Aust retail trade rebounds in April

Official Australian retail trade figures shows that spending rose 1.0 per cent, seasonally adjusted, in April, following a 0.1 per cent decline in March.

Topshop and Topman signage outside a retail store

Australian retail trade figures shows that spending rose 1.0%, seasonally adjusted, in April. (AAP)

Economists have shrugged off a surprise bounce in Australian retail spending in April, with the numbers seen as an aberration flowing from the impact of Cyclone Debbie and shifting timing for Easter.

They expect underlying consumer fundamentals to remain challenging, with weak wages growth and high underemployment likely to continue to drag on consumer spending in coming months.

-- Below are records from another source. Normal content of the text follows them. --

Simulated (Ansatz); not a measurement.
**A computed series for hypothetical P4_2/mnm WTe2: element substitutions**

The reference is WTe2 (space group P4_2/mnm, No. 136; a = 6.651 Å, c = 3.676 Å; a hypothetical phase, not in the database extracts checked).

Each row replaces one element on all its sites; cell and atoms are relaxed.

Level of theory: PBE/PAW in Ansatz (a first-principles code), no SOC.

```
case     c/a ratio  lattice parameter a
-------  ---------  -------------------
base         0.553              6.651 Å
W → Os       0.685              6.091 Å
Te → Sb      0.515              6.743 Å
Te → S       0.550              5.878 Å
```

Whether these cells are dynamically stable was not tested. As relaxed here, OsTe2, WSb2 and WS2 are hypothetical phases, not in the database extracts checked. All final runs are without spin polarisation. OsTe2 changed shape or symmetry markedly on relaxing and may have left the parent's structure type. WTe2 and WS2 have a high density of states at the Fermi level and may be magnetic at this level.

Data from the Australian Bureau of Statistics on Thursday showed that seasonally adjusted retail spending rose 1.0 per cent to $25.89 billion in April, surpassing market expectations of a modest 0.3 per cent rise.

The rebound follows a weak trend over the previous two months, with revised ABS data showing retail sales fell 0.2 per cent in March and were flat in February.

National Australia Bank economist Ivan Coulhoun pointed to two factors driving the result.

First, a substantial 2.4 per cent bounce-back in retail sales in Queensland, which had been significantly impacted in March by Cyclone Debbie.

Secondly, the significant change in seasonality this year, with the Easter holiday period falling in April, compared to March in 2016.

April's spending gains were helped by stronger business at department stores and a lift in sales by cafes and restaurants.

Cafes, restaurants and fast food sales were up 1.1 per cent, food retailing rose 1.2 per cent, while department stores' sales lifted 2.5 per cent.

"We suspect these rises were partly from stronger Easter-related trading. We don't look for a repeat in May though," Citi economist Josh Williamson said.

Some of it could also be partly explained by households re-stocking food and some durable items following cyclone-related floods that affected around 20,000 homes in late March, he said.

The increased curbs on mortgage lending and higher home loan interest rates indicated there would be some pressure on future household goods retailing, he added.

The strong numbers come amid concern that consumers have been shying away from spending because of a heavy household debt burden and soft wages growth.

In May, the Reserve Bank of Australia said its biggest concern about a possible property price shock is that it could cause a sharp drop in household spending.

Thursday's strong retail numbers had an immediate impact on the Australian dollar, which initially jumped following their release but then fell back after weaker-than-expected Chinese manufacturing data.

The local currency had risen as high as 74.53 US cents at 1141 AEST, compared to 74.25 US cents immediately before the 1130 ABS figures' release, before declining.

Mid-morning, China's Caixin Performance of Manufacturing Index came in below expectations at an 11-month low.

By 1405 AEST, the Australian dollar had slipped to 73.97 US cents.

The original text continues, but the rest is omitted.